We tend to think of epistemology as fashioned by Descartes. the rationalist constructs a neat little system for obtaining certain knowledge. At the time that Descartes came up with the cogito Europe was embroiled in a crisis of skepticism. The Skeptics weren't just anti-religious, though, they were Calvinists! The Calvinists challenged church authority, and the church was the gate keeper of knowledge. So Descartes' system was aimed at wrecking the arguments of the Calvinists, who despised reason and militated for faith as the ulimate route to knowledge.
Descartes failed in that he didn't bring everyone back to the RCC, but he succeeded beyond his wildest in that he established the method of empirical scientific proof through statistical verification, or helped to do so. Since that time we have tended to think of epistemology as a need little discipline that sets out a systematic system and 1,2,3 we have the truth because we know how we know.
But it doesn't work that way in modernity. Things are too complex. One thing that happened since WWII was a current in German thought that goes back to Brintano and the 19th century came to fruition in the guise of a Nazi, even one accepted in the land of the Nazi deafters.
I speak of course of Heigeggerian epistemology. That is a very appropriate juncture for a Christian to move into thinking about epistemology, since Heidegger was influenced by two major Christian thinkers, in the liberal tradition; the 'father' of modern liberal theology, Schleiermacher, and the "father" of modern existentialism, Keirkegaard. Both were devout Christians.
This phenomenological perspective runs parell to the perspective of mystical religious experience, which is the most sure fire safe guard on faith of which I know.
Heideggerian phenomenology proceeds from a point of allowing the phenomena to suggest their own categories. Rather than "gathering" all data into a heap and forcing it into pre conceived categories, the phenomenologist begins with the root of the experince in sense data and phenomena, and rather than insisting upon filing it where he thinks it goes, he mentally allows the phenomena to suggest its own category.
That means in practicle terms experiencing the presence of God rather than insisting through rationalistic means that God exists and God is thus and so. One experiences God and then comes to an understanding of the nature of God.

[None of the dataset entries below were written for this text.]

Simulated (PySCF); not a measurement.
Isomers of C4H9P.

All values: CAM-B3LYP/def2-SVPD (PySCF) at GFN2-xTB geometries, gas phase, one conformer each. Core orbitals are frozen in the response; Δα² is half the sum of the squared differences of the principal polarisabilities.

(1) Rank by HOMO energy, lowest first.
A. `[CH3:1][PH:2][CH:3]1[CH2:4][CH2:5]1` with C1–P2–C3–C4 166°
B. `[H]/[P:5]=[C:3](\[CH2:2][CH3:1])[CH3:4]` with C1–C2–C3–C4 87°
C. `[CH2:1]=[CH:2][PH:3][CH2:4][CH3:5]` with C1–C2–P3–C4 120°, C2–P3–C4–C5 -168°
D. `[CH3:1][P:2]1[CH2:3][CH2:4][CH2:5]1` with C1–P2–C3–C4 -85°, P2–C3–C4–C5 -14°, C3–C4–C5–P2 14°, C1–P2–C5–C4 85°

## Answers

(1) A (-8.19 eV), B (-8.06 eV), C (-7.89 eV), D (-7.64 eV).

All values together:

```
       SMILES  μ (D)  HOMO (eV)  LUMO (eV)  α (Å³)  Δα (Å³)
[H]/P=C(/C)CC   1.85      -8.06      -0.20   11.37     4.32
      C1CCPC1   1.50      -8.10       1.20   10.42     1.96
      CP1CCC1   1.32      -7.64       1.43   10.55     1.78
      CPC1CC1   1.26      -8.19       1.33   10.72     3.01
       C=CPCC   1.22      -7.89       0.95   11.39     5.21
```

Now I'm not saying that this can be a total epistemology in and of itself. We also have empirical knowledge and revelation. But you know my view on revelation of the Bible, that is a recored f people's experiences of god; that is very phenomenological. rather than be dictated their theological tenets, they recored their expediences and that becomes the tenet as the community compares it to its own experiences; the dialectical presence model of inspiration that Barth and others spoke of.